Solow to remain in Europe after Sussex win
A stalking second behind lone speed Arod, Solow had to work a bit to reel in the front runner late in the one-mile contest. Under Maxime Guyon, he did just that to edge clear by a half-length.
"He is easy to ride. He doesn't pull," Guyon said. "After he uses his turn of foot, he stops a little bit, which is why he doesn't win easy, but he's really good."
A heavy 2-5 favorite in the market after dual classic winner Gleneagles was taken out of the Sussex at declaration time Monday, Solow has now won four Group 1s in a row. A scintillating win in the Dubai Turf (G1) at Meydan in late March was followed by scores in the Prix d'Ispahan (G1) at Longchamp and the Queen Anne (G1) at Royal Ascot.
"Maxime said that he was always confident that he was going to win but I wasn't certain," Head said. "The rest developed into a bit of sprint, they didn't go a fast pace, so the winning distance was never going to be huge -- that's why he won by half a length."
The Sussex was a "Win and You're In" prep for the Breeders' Cup Mile (G1), but Head, who won the Mile twice aboard Miesque and trained Goldikova to three wins in the race, was never been too keen on the idea of bringing Solow over for it. His wins this year have come at either nine furlongs or over stiff miles at Ascot and Goodwood, and he wouldn't find anything approaching the latter at Keeneland.
Head pretty much ruled out any trip to America with Solow following the Sussex, saying he has but one race left on his agenda this year.
"Solow's next race will be in the Queen Elizabeth II (G1) at Ascot [on October 17] and the softer the better for him," he said. "I don't think he'll run before and he'll have a well-deserved vacation afterwards."
Arod, exiting wins in the Diomed (G3) at Epsom and Summer Mile (G2) at Ascot, nearly pulled off the upset over ground that had pretty much dried and quickened following rains in the area late last week at at the weekend. The front end certainly wasn't a bad place to be as the course firmed up Wednesday, with Arod running a good one and Sands of Fortune leading throughout in a 2 5/8-mile handicap in the day's opener.
Arod is also likely to take a pass on the Breeders' Cup Mile, with the Prix du Moulin (G1) at Longchamp in September serving as a possible tune-up for the Cox Plate (G1) at Moonee Valley in Australia the following month.

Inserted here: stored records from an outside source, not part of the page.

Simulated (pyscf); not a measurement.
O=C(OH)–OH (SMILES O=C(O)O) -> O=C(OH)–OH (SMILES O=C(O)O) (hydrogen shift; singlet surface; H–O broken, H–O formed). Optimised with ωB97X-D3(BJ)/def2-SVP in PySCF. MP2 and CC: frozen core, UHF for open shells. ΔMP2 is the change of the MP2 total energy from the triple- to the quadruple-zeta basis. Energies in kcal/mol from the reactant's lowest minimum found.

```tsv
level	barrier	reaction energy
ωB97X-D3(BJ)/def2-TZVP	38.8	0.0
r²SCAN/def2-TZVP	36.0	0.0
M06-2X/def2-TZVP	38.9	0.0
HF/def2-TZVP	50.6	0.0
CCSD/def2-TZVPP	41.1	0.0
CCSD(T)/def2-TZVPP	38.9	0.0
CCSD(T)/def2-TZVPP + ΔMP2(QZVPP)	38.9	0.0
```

"The Breeders' Cup is at Keeneland this year, but although he does go round a turn I think that would almost be too tight a track," trainer Peter Chapple-Hyam said. "He's well-balanced but he is a long-striding horse."
It was the uncertainty of course conditions that prompted Aidan O'Brien to pull Gleneagles from Sussex consideration, denying Goodwood race goers an opportunity to see an epic showdown between him and Solow. While the removal of Gleneagles now seems premature in retrospect given how the ground dried out, it does raise the tantalizing possibility that Europe's best three-year-old miler could meet the continent's best three-year-old middle-distance performer, Golden Horn, in next month's Juddmonte International (G1) at York.